The three games every advertiser must play to be effective

by Nigel Hollis

In an a WARC newsletter item Keith Weed, then chief marketing and communications officer at Unilever, talks about the need for his company to play two games: support global brands based on universal truths and manage a portfolio of targeted, niche brands. But I would suggest that brands actually need to play three games at once.

If you are marketing a reasonably-sized brand of any type, you have to ensure that you are building sales now and for the future. To do so, as we highlighted in our Mastering Momentum report brands need to outperform their competition at experience, exposure, and activation. The most important to growth is exposure, but once a brand reaches a reasonable size it inevitably needs to start reaching out to a more diverse set of customers and that presents the need to achieve to different and sometimes opposed objectives: reach and relevance. So, to be effective you need to reach a general audience and target specific niche groups at the same time.

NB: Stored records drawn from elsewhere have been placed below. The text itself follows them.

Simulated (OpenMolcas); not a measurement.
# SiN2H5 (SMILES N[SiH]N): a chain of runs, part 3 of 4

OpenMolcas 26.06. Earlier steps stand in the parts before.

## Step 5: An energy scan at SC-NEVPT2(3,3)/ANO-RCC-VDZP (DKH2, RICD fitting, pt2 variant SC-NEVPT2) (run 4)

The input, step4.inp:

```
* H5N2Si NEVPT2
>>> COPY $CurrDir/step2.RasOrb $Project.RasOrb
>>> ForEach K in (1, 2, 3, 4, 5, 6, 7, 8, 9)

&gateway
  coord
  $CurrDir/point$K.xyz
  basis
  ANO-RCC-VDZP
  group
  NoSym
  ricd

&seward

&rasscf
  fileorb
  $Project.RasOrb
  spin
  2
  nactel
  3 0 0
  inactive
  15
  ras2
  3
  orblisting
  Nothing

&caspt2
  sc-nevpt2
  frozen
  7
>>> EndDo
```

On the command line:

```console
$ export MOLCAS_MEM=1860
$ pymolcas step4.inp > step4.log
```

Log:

If you want to influence someone with your advertising you first have to reach them and for a multitude of reasons, not least the way campaigns are planned, bought and delivered, most digital campaigns tend not reach a wide audience. Buying a lot of cheap impressions does not guarantee reach and it certainly does not guarantee that anyone is going to pay attention to the ads. On the other hand, the obvious benefit of digital is the ability to target specific groups of people. But, particularly if that targeting is informed only by behavioural data, it is likely that people will be exposed to the advertising late in the day, close to the decision point when they may already have made up their mind about which brand to buy (or in the case of retargeting, after it has been made). If advertising is going to deflect behaviour at this point it must not only engage attention, it must make its impression compelling enough to disrupt people’s instinctive inclination and appeal to a more deliberative mindset. It needs to be hyper-relevant. And that is tough thing to achieve across disparate groups of people.

This is why some advertisers have found it far more productive to balance digital calls to action with brand building advertising that seeks to predispose people to buy before they even start shopping. This is the equivalent of the global brand, a broad platform based on real consumer insight that can appeal across a wide audience, enabling the use of high reach media. And thanks to the IPA Awards we have obvious and successful cases in high activation categories where this has proven to be effective: Premier Inn, Direct Line and the AA. Campaigns that effectively balance brand building and activation smooth the way to a purchase by predisposing people to choose the brand and makes them more likely to pay attention its advertising when shopping the category.

So, what do you think? Should all advertisers play these three games?  Please share your thoughts.